A gate assembly designed to regulate tidal flows should ideally be somewhat adjustable to accommodate different goals and tidal, seasonal, and weather conditions. A tidal gate assembly must be corrosion resistant and sufficiently rugged to operate unattended in potentially rough conditions.

From the foregoing, it should be apparent that the need exists for simple, rugged, and adjustable gate systems and methods for regulating the flow of tidal water through a conduit.

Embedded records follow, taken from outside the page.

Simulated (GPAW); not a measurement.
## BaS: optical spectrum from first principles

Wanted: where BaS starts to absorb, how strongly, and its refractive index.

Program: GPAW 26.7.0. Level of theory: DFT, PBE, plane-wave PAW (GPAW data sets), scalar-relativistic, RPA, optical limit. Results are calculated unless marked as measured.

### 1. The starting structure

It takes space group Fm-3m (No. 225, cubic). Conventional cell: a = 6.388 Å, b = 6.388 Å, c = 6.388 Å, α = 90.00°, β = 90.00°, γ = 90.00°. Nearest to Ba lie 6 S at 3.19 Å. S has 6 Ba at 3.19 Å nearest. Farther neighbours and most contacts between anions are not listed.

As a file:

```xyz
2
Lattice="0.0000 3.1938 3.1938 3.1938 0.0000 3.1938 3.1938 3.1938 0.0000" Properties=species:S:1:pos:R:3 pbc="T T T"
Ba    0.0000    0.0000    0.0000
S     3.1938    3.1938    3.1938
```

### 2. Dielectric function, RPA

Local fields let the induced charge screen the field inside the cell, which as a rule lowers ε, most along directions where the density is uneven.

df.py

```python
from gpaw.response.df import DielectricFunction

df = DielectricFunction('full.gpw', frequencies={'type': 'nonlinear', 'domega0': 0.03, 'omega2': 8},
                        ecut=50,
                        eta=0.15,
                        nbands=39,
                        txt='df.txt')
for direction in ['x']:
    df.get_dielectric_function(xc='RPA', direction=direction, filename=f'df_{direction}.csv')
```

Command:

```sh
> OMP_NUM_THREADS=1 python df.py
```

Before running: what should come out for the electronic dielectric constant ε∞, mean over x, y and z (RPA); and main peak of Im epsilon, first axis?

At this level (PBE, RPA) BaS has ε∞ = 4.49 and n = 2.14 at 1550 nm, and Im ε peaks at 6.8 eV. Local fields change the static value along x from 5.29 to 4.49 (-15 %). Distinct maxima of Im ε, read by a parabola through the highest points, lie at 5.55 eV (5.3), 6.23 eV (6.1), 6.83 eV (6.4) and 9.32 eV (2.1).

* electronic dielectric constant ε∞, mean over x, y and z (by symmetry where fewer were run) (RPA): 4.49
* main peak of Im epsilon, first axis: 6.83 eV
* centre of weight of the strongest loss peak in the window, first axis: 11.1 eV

The present invention may be embodied as a tidal gate system and method for a regulating the flow of tidal waters between a first side and a second side of a main opening. The tidal gate system comprises a primary door member defining a regulated opening, a secondary door member sized and dimensioned to cover the regulated opening, a door float, and a regulation float. Gravity biases the primary and secondary door members into their closed positions. The door float causes the secondary door assembly to move out of its closed position when a primary water level on the first side of the main opening exceeds a predetermined regulated opening level. The regulation float is operatively connected to the secondary door assembly such that the regulation float forces the secondary door assembly into its closed position when the primary water level exceeds a predetermined regulation float level.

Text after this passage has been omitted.